Yakko, Wakko and Dot return for a very politically-minded reboot of Animaniacs.

Courtesy Amblin Television/Warner Bros. Animation/Hulu

Because it was the early '90s, one version of the zippy theme song for the original Animaniacs includes a reference to Bill Clinton playing the sax. Clinton jokes were everywhere in that era, even in cartoons supposedly aimed at kids, and as a show specializing in meta humor and mile-a-minute cultural references, Animaniacs was no different. Sprinkled in among the many Looney Toon homages, Disney parodies and sprightly musical numbers was the occasional political gag or segment that surely went over the heads of millennial kids like myself, but appealed to the adults in the room who understood what was going on with the Whitewater scandal.

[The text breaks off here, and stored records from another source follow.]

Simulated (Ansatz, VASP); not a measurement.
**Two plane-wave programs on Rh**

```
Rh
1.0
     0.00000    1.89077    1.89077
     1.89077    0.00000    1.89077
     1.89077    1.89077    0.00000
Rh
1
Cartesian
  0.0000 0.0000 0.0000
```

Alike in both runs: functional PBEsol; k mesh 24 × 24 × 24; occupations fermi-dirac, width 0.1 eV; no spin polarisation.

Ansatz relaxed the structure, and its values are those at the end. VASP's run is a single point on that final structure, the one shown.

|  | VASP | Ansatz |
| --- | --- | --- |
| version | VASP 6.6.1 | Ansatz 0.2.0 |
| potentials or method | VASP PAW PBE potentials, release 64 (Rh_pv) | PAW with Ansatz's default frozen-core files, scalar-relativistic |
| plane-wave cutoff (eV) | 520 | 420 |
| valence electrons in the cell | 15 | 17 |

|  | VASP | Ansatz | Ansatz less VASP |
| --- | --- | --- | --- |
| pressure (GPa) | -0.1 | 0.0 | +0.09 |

Because it's 2020, the new Animaniacs theme song includes a line in which the characters proclaim they are "Gender balanced, pronoun neutral, and ethnically diverse." It's just one sign that the reboot, now streaming on Hulu, is thoroughly of This Moment – among the 13 episodes, there is a segment involving a bizarre allegory for gun control (using bunnies instead of guns!), puns about fake news and "Make America Great Again," and, of course, at least one (Hillary) Clinton jab. There are still pop culture references galore, to be sure – the opening scene from the first episode hits the ball straight down the middle of millennial sensibilities with a Jurassic Park parody – but the balance has noticeably tilted more heavily toward the explicitly political.

Should we have expected anything different? After all, following the last four years, is it even possible to make meta humor without speaking directly to how wild, surreal and utterly zany to the max everything in real life has become?

Maybe not – but oh, how I wish the writers had tried a bit harder to do so anyway. What makes the original incarnation still watchable decades later – even as many of the references are very of their time – is the timelessness of their original characters. In addition to the Warner siblings Yakko (voiced by Rob Paulsen), Wakko (Jess Harnell), and Dot (Tress MacNeille) the show birthed a number of distinct and memorable personalities who rotated throughout the Animaniacs universe, including Slappy the Squirrel (Sherri Stoner), a curmudgeonly veteran cartoon star; Rita (Bernadette Peters) and Runt (Frank Welker), a singing cat and dimwitted dog pair; and Colin (Colin Wells), the chatty boy who tells offbeat stories about his friend Randy Beaman.

The reboot lacks such variety, instead focusing primarily on the Warner siblings and Pinky and the Brain segments, with hardly any other familiar faces or new characters. (One admittedly clever segment, a deliberate nod to the classic Elmer Fudd-Bugs Bunny cartoons, attempts to address the absence of those other characters, but self-referential mugging of this sort only does so much to fill the gap.)

At its best, the earlier version's team really committed to absurdist humor and clever wordplay that managed to transcend the single-joke-y nature of many of its recurring segments; they got a surprising amount of mileage out of those endless Italian mob movie parodies via the Goodfeathers. And like, say, Who Framed Roger Rabbit? and The Simpsons, it was equally adept at melding highbrow references with slapstick and groan-worthy puns.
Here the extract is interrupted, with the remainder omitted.